Integrate/aggregate signals across spatial layers#

In this notebook, we will describe some usage principles for the aggregate method.

Let’s first import some useful libraries and create some dummy data to show the example.

%load_ext autoreload
%autoreload 2

%load_ext jupyter_black
import os

os.environ["USE_PYGEOS"] = "0"
import spatialdata_plot
from spatialdata.datasets import blobs
sdata = blobs()
sdata
SpatialData object with:
├── Images
│     ├── 'blobs_image': SpatialImage[cyx] (3, 512, 512)
│     └── 'blobs_multiscale_image': MultiscaleSpatialImage[cyx] (3, 512, 512), (3, 256, 256), (3, 128, 128)
├── Labels
│     ├── 'blobs_labels': SpatialImage[yx] (512, 512)
│     └── 'blobs_multiscale_labels': MultiscaleSpatialImage[yx] (512, 512), (256, 256), (128, 128)
├── Points
│     └── 'blobs_points': DataFrame with shape: (<Delayed>, 4) (2D points)
├── Shapes
│     ├── 'blobs_circles': GeoDataFrame shape: (5, 2) (2D shapes)
│     ├── 'blobs_multipolygons': GeoDataFrame shape: (2, 1) (2D shapes)
│     └── 'blobs_polygons': GeoDataFrame shape: (5, 1) (2D shapes)
└── Tables
      └── 'table': AnnData (26, 3)
with coordinate systems:
▸ 'global', with elements:
        blobs_image (Images), blobs_multiscale_image (Images), blobs_labels (Labels), blobs_multiscale_labels (Labels), blobs_points (Points), blobs_circles (Shapes), blobs_multipolygons (Shapes), blobs_polygons (Shapes)
import matplotlib.pyplot as plt

fig, axs = plt.subplots(ncols=3, figsize=(12, 3))

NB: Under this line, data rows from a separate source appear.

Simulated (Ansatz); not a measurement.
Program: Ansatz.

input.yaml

sdata.pl.render_images("blobs_image").pl.show(ax=axs[0])
sdata.pl.render_labels("blobs_labels").pl.show(ax=axs[1])
sdata.pl.render_points("blobs_points").pl.show(ax=axs[2])
../../../../_images/264a3161c9c2d4c85d169e3bb58c49b95969aa8777f5982424a87cdc7280e25c.png

We can do various type of aggregations:

  • aggregate images by labels

  • aggregate points by shapes

  • aggregate shapes by shapes

Aggregations between mixed raster and non-raster types are currently not supported (but will be).

The API function for aggregation is spatialdata.aggregate. It is also possible to perform aggregation using the convenience method spatialdata.SpatialData.aggregate, which simply calls the previous one and automatically fills some values (values_sdata and by_sdata) with self; we will see this below.

Let’s start with aggregation of images by labels. This can be achieved with one line of code:

Aggregating images by labels#

sdata_im = sdata.aggregate(values="blobs_image", by="blobs_labels", agg_func="mean")

As default, the aggregation function is sum but it can be changed with the agg_func parameter. We can inspect the table inside the returned SpatialData object to confirm that the operation results in retrieving the mean intensity of each image channel within the boundaries of the labels. We can also visualize the results with spatialdata-plot. By overlaying the labels with the channel where we performed aggregation, we can better appreciate the results. Labels that overlap with high intensity of the channels have indeed a higher mean intensity.

The features of the new table are the following:

sdata_im["table"].var_names
Index(['channel_0_mean', 'channel_1_mean', 'channel_2_mean'], dtype='object')
ax = plt.gca()
sdata.pl.render_images("blobs_image", cmap="viridis", channel=1).pl.show(ax=ax)
sdata_im.pl.render_labels(color="channel_1_mean", fill_alpha=0.5).pl.show(ax=ax)
../../../../_images/4423c1e536c366e05ee88a7e0e6f3cb1637ce7c7ed26d22143112686608ae2a8.png

We can also aggregate points by shapes. For example, let’s count the number of points that overlap each shape.

Here we see the points and shapes that we will use for aggregation.

Aggregating points by shapes#

sdata["blobs_points"].compute()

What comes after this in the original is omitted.